A trademark owner who has not registered it may have a valid right to prevent others from using the trademark, but will have a more difficult time of proving ownership and that the others are violating his exclusive rights.


A trademark or trade mark is a distinctive sign of some kind which is used by a business to uniquely identify its products and services to consumers, and to distinguish its products or services from those of other businesses. A trademark is a type of industrial property which is distinct from other forms of intellectual property. You may not copy a trademark onto your own similar products, whether or not the trademark is registered.

Conventionally, a trademark comprises a name, word, phrase, logo, symbol, design, image, or a combination of these elements. There is also a range of non-conventional trademarks comprising marks which do not fall into these standard categories, including distinctive colors and sounds. A similar notion of "trade dress" may apply to an entire operation, such as a golf-course layout, or the style of a restaurant chain.
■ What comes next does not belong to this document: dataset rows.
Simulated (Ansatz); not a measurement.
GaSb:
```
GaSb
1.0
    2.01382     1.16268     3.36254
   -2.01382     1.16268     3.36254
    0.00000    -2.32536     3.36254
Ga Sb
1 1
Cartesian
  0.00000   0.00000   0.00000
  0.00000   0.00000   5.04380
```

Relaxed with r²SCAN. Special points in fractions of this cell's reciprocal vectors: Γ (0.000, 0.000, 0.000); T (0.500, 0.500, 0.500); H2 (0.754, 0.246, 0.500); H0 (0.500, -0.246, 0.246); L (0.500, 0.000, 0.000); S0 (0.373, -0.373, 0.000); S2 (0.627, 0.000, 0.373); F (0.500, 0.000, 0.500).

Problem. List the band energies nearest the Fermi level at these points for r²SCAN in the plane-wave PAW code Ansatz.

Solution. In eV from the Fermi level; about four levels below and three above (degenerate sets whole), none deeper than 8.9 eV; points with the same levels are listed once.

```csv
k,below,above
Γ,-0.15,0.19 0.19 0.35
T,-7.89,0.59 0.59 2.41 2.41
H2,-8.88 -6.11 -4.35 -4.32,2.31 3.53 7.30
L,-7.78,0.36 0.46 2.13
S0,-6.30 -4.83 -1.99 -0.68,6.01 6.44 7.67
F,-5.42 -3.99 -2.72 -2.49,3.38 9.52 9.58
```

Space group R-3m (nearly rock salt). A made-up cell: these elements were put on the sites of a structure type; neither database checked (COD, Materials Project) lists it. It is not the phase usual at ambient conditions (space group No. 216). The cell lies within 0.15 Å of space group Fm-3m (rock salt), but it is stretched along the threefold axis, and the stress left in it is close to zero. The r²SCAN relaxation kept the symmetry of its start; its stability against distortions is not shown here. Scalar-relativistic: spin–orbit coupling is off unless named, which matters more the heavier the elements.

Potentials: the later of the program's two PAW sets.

The term trademark is also used informally to refer to any distinguishing attribute by which an individual is readily identified, particularly the well known characteristics of celebrities. Such trademarks can be a style of haircut (Elvis Presley's distinctive ducktail), articles of clothing or accessories (Liberace's flamboyant costumes and jewelry or Elton John's oversize sunglasses), facial hair (Groucho Marx's mustache), or even breast size (Dolly Parton and Pamela Anderson).